Guatemalan presidential candidates campaigning in the US

Michael Ahn Paarlberg,  a Ph.D. candidate in political science at Georgetown University, has a post at The Monkey Cage on "This is why the two leading candidates for Guatemala’s presidency came to the U.S. to campaign." The post builds on his dissertation which looks at "diaspora influence on politics in Mexico, El Salvador and the Dominican Republic" to help interpret why candidates from Guatemala have been campaigning in the US even though those Guatemalans in the diaspora cannot vote.
In sum, diaspora campaigning doesn’t necessarily win politicians votes from either migrants or their relatives, who probably already favor one side or the other. But communication between migrants and relatives more likely reinforces existing partisan attitudes within families. Those relatives might be more motivated to go out and win votes among neighbors and friends. And yet even if they don’t, politicians will continue to campaign abroad, because the perception that migrants have such influence persists.
And in politics, perception is everything.
Mexicans living in the US tend to vote for the PAN over the PRI. They have negative memories of PRI rule, one of the main reasons many of them left. In the case of El Salvador, the diaspora heavily favors the FMLN. That's because they fled government violence committed against the civilian population during the war. Presidential candidates don't win over voters in the US. The voters' loyalties were fixed prior to their leaving their home countries.
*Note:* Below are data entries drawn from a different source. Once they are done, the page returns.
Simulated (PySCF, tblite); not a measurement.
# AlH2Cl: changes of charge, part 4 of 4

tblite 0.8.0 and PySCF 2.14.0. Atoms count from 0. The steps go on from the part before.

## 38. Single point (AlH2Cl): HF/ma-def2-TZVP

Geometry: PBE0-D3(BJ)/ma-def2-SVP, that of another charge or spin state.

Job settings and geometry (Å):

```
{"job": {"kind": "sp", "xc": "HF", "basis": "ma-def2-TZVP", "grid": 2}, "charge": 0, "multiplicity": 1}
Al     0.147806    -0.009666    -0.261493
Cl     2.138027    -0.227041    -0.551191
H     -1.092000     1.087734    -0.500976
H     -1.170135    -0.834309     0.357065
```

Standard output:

However, I don't know what to think in the case of Guatemala residing in the US can't vote. Parties raise some money here, I believe, but their fundraising and campaigning activities in the US are not as extensive as those of Salvadoran parties. And really, none of today's political parties existed when many of them left Guatemala. The PAN and the URNG have the longest political histories of any existing political parties. Perhaps there's less campaigning here (if there is) because fewer strategists and parties think that it matters compared to dynamics confronting other diaspora groups.

In El Salvador's case, candidates come to the US to explain their positions in order to gain the support of their family members at home. They want some money. However, they also visit in order to demonstrate to US officials that they are serious candidates, moderates, who the US should not worry about if elected. It appears that the battle over the Salvadoran diaspora community has been much more intense than it has been for the other Central American nations.

I interviewed Pablo Ceto about this in 2013.
MK: estaba pensando en qué es… bueno los guatemaltecos en los Estados Unidos no tienen una fuerza política en Guatemala como en El Salvador, porque hay muchos salvadoreños en los Estados Unidos que tienen fuerza entre los partidos allá, pero aquí nunca ví nada de esto.
Ceto: No, aquí ha habido más problemas de liderazgo en Estados Unidos.  Siempre hay una gente que quiere todo,  digno de los pasos, entonces los otros dicen no, mejor no.  Hay intentos, hay mucha gente de Estados Unidos, que no están por eso y solo para decirles, hagan esto, hagan lo otro.  
MK: casi dos millones de guatemaltecos allá mandan mucho dinero, pero 
Ceto: Hay esfuerzos, pero todavía no.  
I don't know. He thought that the diaspora was a potential source of money and know-how for the party-based left, but from its performance last weekend, it doesn't look like they succeeded.